Thus, a stable protective layer can be obtained so as to provide
high quality images in a stable manner for a long period of
time.
[0052] The image forming apparatus of the present invention
includes the protective layer for image-bearing member containing
virtually no metal component formed on the image bearing member,
when the charging unit is located in contact with or close to the
surface of the image bearing member. Thus, the image bearing member
can be used without being exposed to much electrical stress cause
by the charging unit, so as to obtain high quality images in a
stable manner for a long period of time. Moreover, the surface of
the image bearing member is not smeared with a metal oxide or the
like, and thus the charging unit less changes over time, thereby
improving durability.
[0053] According to the image forming apparatus of the present
invention, because the protective layer formed on the surface of
the image bearing member advantageously extremely minimizes changes
in the surface condition thereof, cleaning can be stably performed
for a long period of time even in the case of using a toner having
a large circularity or a toner having a small average particle
diameter, in which the quality of the cleaning greatly varies
depending on changes in the condition of the image bearing member.
Therefore, high quality images can be obtained in a stable manner
for a long period of time.
[0054] Since the process cartridge of the present invention
includes the protective layer forming device including the
image-bearing member protecting agent, an excellent protective
layer can be formed on the surface of the image bearing member, and
the image bearing member can be used without being replaced for a
long period of time. Thus, it is possible to greatly lengthen the
period of time for which the process cartridge can be used without
being replaced. Therefore, low running cost and reduction of large
amount of waste can be achieved.
[0055] According to the process cartridge of the present invention,
when the image bearing member contains a thermosetting resin at
least in the outermost surface layer, the image-bearing member
protecting agent can protect the image bearing member from being
deteriorated by electrical stress, and thus the image-bearing
member protecting agent allow the image bearing member containing
the thermosetting resin to continuously provide long durability
against mechanical stress applied thereon. Thus, it is possible to
greatly lengthen the period of time for which the process cartridge
can be used without being replaced. Therefore, low running cost and
reduction of large amount of waste can be achieved.

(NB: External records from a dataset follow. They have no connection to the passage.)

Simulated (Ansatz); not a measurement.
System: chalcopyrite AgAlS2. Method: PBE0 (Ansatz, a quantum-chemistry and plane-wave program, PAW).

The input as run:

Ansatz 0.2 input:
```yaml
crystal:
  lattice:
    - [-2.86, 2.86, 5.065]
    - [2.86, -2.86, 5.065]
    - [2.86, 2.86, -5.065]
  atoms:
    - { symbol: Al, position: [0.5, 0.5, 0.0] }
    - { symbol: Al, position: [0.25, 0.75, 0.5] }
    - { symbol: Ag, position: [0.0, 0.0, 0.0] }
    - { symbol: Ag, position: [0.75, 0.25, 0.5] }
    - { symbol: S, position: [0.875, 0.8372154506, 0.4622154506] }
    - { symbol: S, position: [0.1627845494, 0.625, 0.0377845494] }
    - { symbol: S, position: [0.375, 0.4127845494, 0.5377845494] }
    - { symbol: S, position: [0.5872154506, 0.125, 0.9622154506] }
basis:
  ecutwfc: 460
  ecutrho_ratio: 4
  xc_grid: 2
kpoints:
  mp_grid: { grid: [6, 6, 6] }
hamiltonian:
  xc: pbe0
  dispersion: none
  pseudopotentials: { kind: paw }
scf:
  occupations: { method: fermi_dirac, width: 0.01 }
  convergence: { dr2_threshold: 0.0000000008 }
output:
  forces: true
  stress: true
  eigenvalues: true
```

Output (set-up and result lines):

[0056] The process cartridge of the present invention includes the
protective layer for the image-bearing member containing virtually
no metal component formed on the image bearing member, when the
charging unit is located in contact with or close to the surface of
the image bearing member. Thus, the image bearing member can be
used without being exposed to much electrical stress caused by the
charging unit, so as to obtain high quality images in a stable
manner for a long period of time. Moreover, the surface of the
image bearing member is not smeared with a metal oxide or the like,
and thus the charging unit less changes over time, thereby
improving durability. Therefore, low running cost and reduction of
large amount of waste can be achieved.
BRIEF DESCRIPTION OF THE DRAWINGS
[0057] FIG. 1 is an enlarged view of a configuration example of a
protective layer forming device according to the present
invention.
[0058] FIG. 2 is an enlarged view of a configuration example of a
process cartridge according to the present invention.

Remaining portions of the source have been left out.